Online Recipe Book


Lo Mein

Yield
2 servings
Prep info
5 min prep + 15min to 1 hr marinade & prep + 20 min cook
Prep time
1 hour
Cook time
20 minutes
Time required
1 hour, 20 minutes
Oven preheat
N/A
Type
Mains - Misc
Status
Tried
Tags
Chinese

Ingredients

  • water (as needed to boil noodles)
  • 1/2 t minced garlic
  • 1 t grated ginger (fresh)
  • Sauce Mix:
  • 3 T soy sauce
  • 2 T oyster sauce
  • 2 T hoisin sauce
  • 1 T sesame oil
  • 1/4 t five spice powder
  • The Rest:
  • 300 g sliced meat (lean)
  • 1/2 t corn starch
  • 1/4 c water
  • canola oil (as needed)
  • 2 T sake (or dry sherry)
  • 100 g chopped mushrooms
  • 6 sliced green onion
  • 160 g shredded bok choy
  • 130 g dried noodles
  • 1/2 T Asian chili garlic sauce

Method

1. Place plate-bowls in the oven on low to warm up.

2. In separate small bowl, mix garlic and ginger; set aside.

3. Bring water to a boil over high heat.  Once boiling, cover and keep at a simmer until you add the noodles in step 13.

Sauce:

4. Whisk sauce ingredients together in medium bowl.
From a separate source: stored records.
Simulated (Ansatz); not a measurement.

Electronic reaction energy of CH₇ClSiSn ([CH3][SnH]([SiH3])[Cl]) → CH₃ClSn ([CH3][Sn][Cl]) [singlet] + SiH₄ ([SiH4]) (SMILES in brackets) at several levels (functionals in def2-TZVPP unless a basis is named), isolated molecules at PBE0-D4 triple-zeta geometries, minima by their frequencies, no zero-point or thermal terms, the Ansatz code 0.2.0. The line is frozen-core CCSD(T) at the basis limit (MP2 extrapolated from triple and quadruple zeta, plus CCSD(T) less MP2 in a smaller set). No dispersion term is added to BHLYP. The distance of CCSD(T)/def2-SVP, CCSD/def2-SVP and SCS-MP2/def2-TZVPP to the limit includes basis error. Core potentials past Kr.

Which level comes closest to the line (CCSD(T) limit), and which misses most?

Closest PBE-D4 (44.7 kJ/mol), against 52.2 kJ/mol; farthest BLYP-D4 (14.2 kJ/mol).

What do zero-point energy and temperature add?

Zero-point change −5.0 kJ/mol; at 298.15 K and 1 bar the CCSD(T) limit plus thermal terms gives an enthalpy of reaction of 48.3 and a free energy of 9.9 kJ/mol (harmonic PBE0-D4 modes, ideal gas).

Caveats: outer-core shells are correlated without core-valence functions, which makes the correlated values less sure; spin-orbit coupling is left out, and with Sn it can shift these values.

5. Place 3 Tbsp of it in a quart-sized zip-lock bag; add meat. Press out as much air as possible and seal bag, making sure that all pieces are coated with marinade. Refrigerate for 15 minutes to 1 hour.

6. Whisk 1/4 cup water and cornstarch into remaining sauce mixture in medium bowl; set aside.

Start cooking:

7. Heat 2 tsp oil in 12" skillet over medium-high heat until just smoking.

8. Add meat in single layer, breaking up clumps with wooden spoon. Cook, without stirring, 1 minute. Continue to cook, stirring occasionally, until browned, 2 to 3 minutes.

9. Add sake to skillet; cook, stirring constantly, until liquid is reduced and meat is well coated, 30 to 60 seconds. Transfer meat to a bowl; set aside.

10. On high heat, add oil if needed, and heat until just smoking. Add mushrooms and cook, stirring occasionally, until light golden brown, 4 to 6 minutes.

11. Add green onions and continue to cook, stirring occasionally, until wilted, 1 to 2 minutes longer; transfer vegetables to bowl with meat.

12. Add oil if needed, and add bok choy to now-empty skillet; cook, stirring occasionally, until spotty brown, 2 to 4 minutes.

13. Stir noodles into boiling water. Cook, stirring occasionally, until noodles are tender, 3-4 minutes for dried noodles.

14. While noodles cook, once bok choy is cooked, clear the center of skillet. Add oil if needed, then add garlic-ginger mixture and cook until fragrant, mashing mixture with spoon, about 30 seconds. Stir garlic mixture into bok choy. 

Put it all together:

15. Add meat-vegetable mixture and sauce mixture to skillet; simmer until thickened and ingredients are well incorporated, 1 to 2 minutes. Remove skillet from heat.

16. Drain noodles and transfer back to pot; add cooked stir-fry mixture and chili-garlic sauce, tossing noodles constantly, until sauce coats noodles.

17. Serve immediately.

Notes

Notes from Source:

Noodles for Lo Mein: Developing the recipe for our Pork Stir-Fry with Noodles, we discovered that not any old noodle will do.

BEST BET: The slightly dry and curly fresh egg noodles labeled “lo mein” from an Asian market boasted firm texture and the best flavor.

BEST ALTERNATIVE: Dried linguine, though not authentic, offered a firm chewiness similar to lo mein.

NO THANKS: Vacuum-packed fresh noodles from the grocery store labeled “Chinese-style” were gummy and pasty.

SJ Note 8 Aug 2010: The flavor of this was really good!  But entirely too much cabbage, so I've reduced that a lot, and we'll definitely use bok choy instead of cabbage next time.  I've increased the noodles, as well.  

SJ Note 6 May 2020: A favorite. Have increased the sauce and veggies; this is well-coated, and makes a filling one-dish meal as written.